Make no mistake. She will come for you, as she came for Lem.” “Dake, m’lord,” Ser Bennis said. “Begging your lordly pardon, you knew him and I never did, but his name were Dake.”

Quote

I never returned to Coldmoat after that, save once, when that woman presumed to carry off one of mine own. When they told me to seek for poor Lem at the bottom of the moat—” “Dake,” said Dunk. “Bennis says his name was Dake.” “Dake?” The fly was creeping down his sleeve, pausing to rub its legs together the way flies do. Ser Eustace shooed it away and rubbed his lip beneath his mustache. “Dake. That was what I said. A staunch fellow, I recall him well. He foraged for us, during the war. We never marched on empty bellies. When Ser Lucas informed me of what had been done to my poor Dake, I swore a holy vow that I would never again set foot inside that castle, unless to take possession. So you see, I cannot go there, Ser Duncan. Not to pay the blood price, nor for any other reason. I cannot.”

The Sworn Sword

Insignificant sheep stealer in hard times. Dake close to Dick, short for Richard....Lonmouth. Lem Lemoncloak.

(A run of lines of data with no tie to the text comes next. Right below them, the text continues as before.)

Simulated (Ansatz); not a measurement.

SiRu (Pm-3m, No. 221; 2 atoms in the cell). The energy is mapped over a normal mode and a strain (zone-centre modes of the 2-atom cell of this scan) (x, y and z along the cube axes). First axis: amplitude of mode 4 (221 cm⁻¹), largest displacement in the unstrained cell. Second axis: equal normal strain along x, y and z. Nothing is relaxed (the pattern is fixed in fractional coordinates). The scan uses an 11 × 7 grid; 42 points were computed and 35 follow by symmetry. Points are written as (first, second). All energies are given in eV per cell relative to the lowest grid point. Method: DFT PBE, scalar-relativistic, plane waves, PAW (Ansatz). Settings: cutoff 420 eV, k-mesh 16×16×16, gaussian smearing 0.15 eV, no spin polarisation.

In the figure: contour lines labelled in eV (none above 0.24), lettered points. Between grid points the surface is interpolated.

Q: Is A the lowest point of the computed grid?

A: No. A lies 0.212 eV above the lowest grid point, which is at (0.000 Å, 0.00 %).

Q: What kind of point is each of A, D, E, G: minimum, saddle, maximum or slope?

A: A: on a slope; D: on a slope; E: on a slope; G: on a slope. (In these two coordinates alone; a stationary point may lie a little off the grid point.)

I consider him and JonCon significant since the two are the last alive with the truth of Rhaegar and Lyanna maybe even ToJ in their hearts. Howland Reed too but he was on the other side.

And Lem/Dake's watery end maybe foreshadowing for the end of Lem/Lonmouth who escaped the same at the Ruby Ford 

And the Dunk era Lem whom Ser Useless mixed up does exist.

Quote

The next day a dozen would-be warriors found their way to Standfast to
assemble among the chickens. One was too old, two were too young, and
one skinny boy turned out to be a skinny girl. Those Dunk sent back to their

Lem was fifty if he was a day, and Pate had weepy eyes; they were the only two who had ever soldiered before. Both had been gone with Ser Eustace and his sons to fight in the Blackfyre Rebellion. The other six were as green as Dunk had feared

And the girl boy reminds one of Arya and this brotherhood of the BwB.

Quote

Ser Bennis egged them on by telling them of the joys of the soldier’s life—loot and women, chiefly. The two old hands agreed with him. Lem had brought back a knife and a pair of fine boots from the Blackfyre Rebellion, to hear him tell it; the boots were too small for him to wear, but he had them hanging on his wall. And Pate could not say enough about some of the camp followers he’d known following the dragon

Quote

And there was Wet Wat too, his head cut near in half, with old Lem and red-eyed Pate and all the rest. They had all been chewing sourleaf with Bennis, Dunk thought at first, but then he realized that it was blood trickling from their mouths. Dead, he thought, all dead, and the brown knight brayed. “Aye, so best get busy. You’ve more graves to dig, lunk. Eight for them and one for me and one for old Ser Useless, and one last one for your baldhead boy.”

Quote

“And when the battle came, m’lord?” Dunk asked. “How did they fare then? How many of them came home with you?” The old knight looked long at him. “Lem,” he said at last, “and Pate, and Dake. Dake foraged for us. He was as fine a forager as I ever knew. We never marched on empty bellies. Three came back, ser. Three and me.” His mustache quivered. “It may take longer than a fortnight.”

Quote

It was a restless night. Lem and red-eyed Pate both snored, the one loudly and the other constantly.